The $3 billion investment that the PGA Tour received from the Strategic Sports Group to create the PGA Tour Enterprises will be divided into four groups to allow players to become equity holders, Monday Q Info reported Wednesday.
A memo was sent to PGA Tour players on Wednesday that detailed the equity groups and how the grants would work.
Group 1 features $750 million of aggregate equity and will be divvied up among 36 players based on career performance, performance over the past five years and results of the Player Impact Program.
Groups 2 and 4 both have $75 million of aggregate equity. Sixty-four players will benefit from the Group 2 money based off of their three-year performance, while 36 players who played a key role in creating the modern PGA Tour, thanks to their career performance, will be in Group 4.
The final group, Group 3, will have $30 million of aggregate equity that gets dished out to 57 players who have earned specific exemptions on the PGA Tour.

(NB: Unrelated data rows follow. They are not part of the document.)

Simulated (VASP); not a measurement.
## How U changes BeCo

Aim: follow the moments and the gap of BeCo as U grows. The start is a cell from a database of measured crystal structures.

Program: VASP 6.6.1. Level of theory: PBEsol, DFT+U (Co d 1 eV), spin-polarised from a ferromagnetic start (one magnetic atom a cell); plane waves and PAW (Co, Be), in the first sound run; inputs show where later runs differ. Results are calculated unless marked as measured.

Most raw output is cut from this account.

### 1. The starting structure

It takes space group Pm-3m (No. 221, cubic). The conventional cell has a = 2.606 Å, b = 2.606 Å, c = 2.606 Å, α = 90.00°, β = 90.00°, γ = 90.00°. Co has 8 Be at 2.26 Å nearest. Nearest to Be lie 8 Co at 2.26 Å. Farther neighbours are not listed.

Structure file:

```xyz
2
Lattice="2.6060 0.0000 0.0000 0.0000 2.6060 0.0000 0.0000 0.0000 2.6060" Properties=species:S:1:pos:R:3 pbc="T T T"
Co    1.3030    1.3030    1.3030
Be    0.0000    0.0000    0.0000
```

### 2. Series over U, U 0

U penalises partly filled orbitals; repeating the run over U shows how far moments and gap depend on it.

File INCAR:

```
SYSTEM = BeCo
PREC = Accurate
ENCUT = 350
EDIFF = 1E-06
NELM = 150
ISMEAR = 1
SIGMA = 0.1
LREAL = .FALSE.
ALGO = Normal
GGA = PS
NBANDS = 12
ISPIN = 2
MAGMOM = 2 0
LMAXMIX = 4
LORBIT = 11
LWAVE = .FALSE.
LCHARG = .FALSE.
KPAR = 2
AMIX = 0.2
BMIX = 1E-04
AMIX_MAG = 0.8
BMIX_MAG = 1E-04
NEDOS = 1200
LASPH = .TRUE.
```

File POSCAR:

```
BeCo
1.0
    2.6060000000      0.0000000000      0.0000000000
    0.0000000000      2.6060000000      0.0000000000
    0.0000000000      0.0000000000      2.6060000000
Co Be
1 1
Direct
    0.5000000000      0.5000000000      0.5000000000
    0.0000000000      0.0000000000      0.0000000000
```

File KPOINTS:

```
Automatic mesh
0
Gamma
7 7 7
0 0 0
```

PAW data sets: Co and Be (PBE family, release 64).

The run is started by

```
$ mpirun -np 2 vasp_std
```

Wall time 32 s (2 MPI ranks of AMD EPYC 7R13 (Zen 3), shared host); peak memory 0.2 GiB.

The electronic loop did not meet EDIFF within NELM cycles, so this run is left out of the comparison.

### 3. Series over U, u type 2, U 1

Of course, those four groups add up to just $930 million of the initial $1.5 billion of Strategic Sports Group’s $3 billion investment. Wednesday’s memo did mention what the other $600 million would be used for, though.
“The recurring player equity grants are incremental to the initial grants, are in the aggregate amount of $600 million, and are planned to be awarded in the amounts of $100 million each year starting with the 2025 PGA Tour season and continuing through the 2030 PGA Tour season (at a minimum),” the memo stated. “It is important to note that all PGA Tour members are eligible to receive recurring grants – regardless of whether or not they received an initial grant.
“These recurring grants will reward future top performers and will be based on last three-year performance, last year performance and Player Impact Program results.”
PGA Tour Enterprises is also permitting a co-investment from Saudi Arabia’s Public Investment Fund as long as it is “subject to all necessary regulatory approvals.”